Oil Spill Stock Scams—Don’t Get Cleaned Out by False Cleanup Claims
The oil spill in the Gulf of Mexico poses more than an environmental and economic threat to the region. It also poses a financial threat to investors in the form of scams promising financial gains from investments in companies that claim to be involved in cleanup operations.
Millions of dollars are being spent daily on short-term cleanup of the spill, which began in April 2010 with a blowout at an oil-drilling platform off the coast of Louisiana. The cost of long-term remediation remains unknown given the uncertainty about the extent of damage to the environment, the fishing industry and tourism.
The staff of the Securities and Exchange Commission and FINRA are issuing this alert to warn investors about potential scams that exploit the Gulf oil spill and related cleanup efforts. While some of the companies touting their role in the cleanup may be legitimate, others could be bogus operations that are only looking to clean out unsuspecting investors.

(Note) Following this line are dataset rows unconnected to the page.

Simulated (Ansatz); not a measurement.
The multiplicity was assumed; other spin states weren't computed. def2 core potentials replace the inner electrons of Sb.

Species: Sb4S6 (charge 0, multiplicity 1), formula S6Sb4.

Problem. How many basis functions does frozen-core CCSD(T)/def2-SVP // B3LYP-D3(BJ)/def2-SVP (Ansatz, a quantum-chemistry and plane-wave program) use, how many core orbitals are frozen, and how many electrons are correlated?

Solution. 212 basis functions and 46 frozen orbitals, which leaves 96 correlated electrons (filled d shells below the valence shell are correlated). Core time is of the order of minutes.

In a recent action, on June 22, 2010, the SEC suspended trading in shares of Green Energy Resources, Inc., of New York, NY, because of questions regarding the accuracy of statements by the company in press releases concerning, among other things, the company’s involvement in the Gulf of Mexico oil spill cleanup effort. In another recent action, on May 25, the SEC suspended trading in shares of ACT Clean Technologies Inc., of Huntington Beach, Calif. The Commission took this action because of questions about the accuracy and adequacy of publicly disseminated information concerning, among other things: (1) British Petroleum’s purported expression of interest in using a so-called oil fluidizer technology purportedly licensed to ACT’s wholly-owned subsidiary for use in cleanup operations in the Gulf of Mexico; and (2) the purported results of field tests finding that the oil fluidizers are effective for use in cleanup efforts in the Gulf of Mexico.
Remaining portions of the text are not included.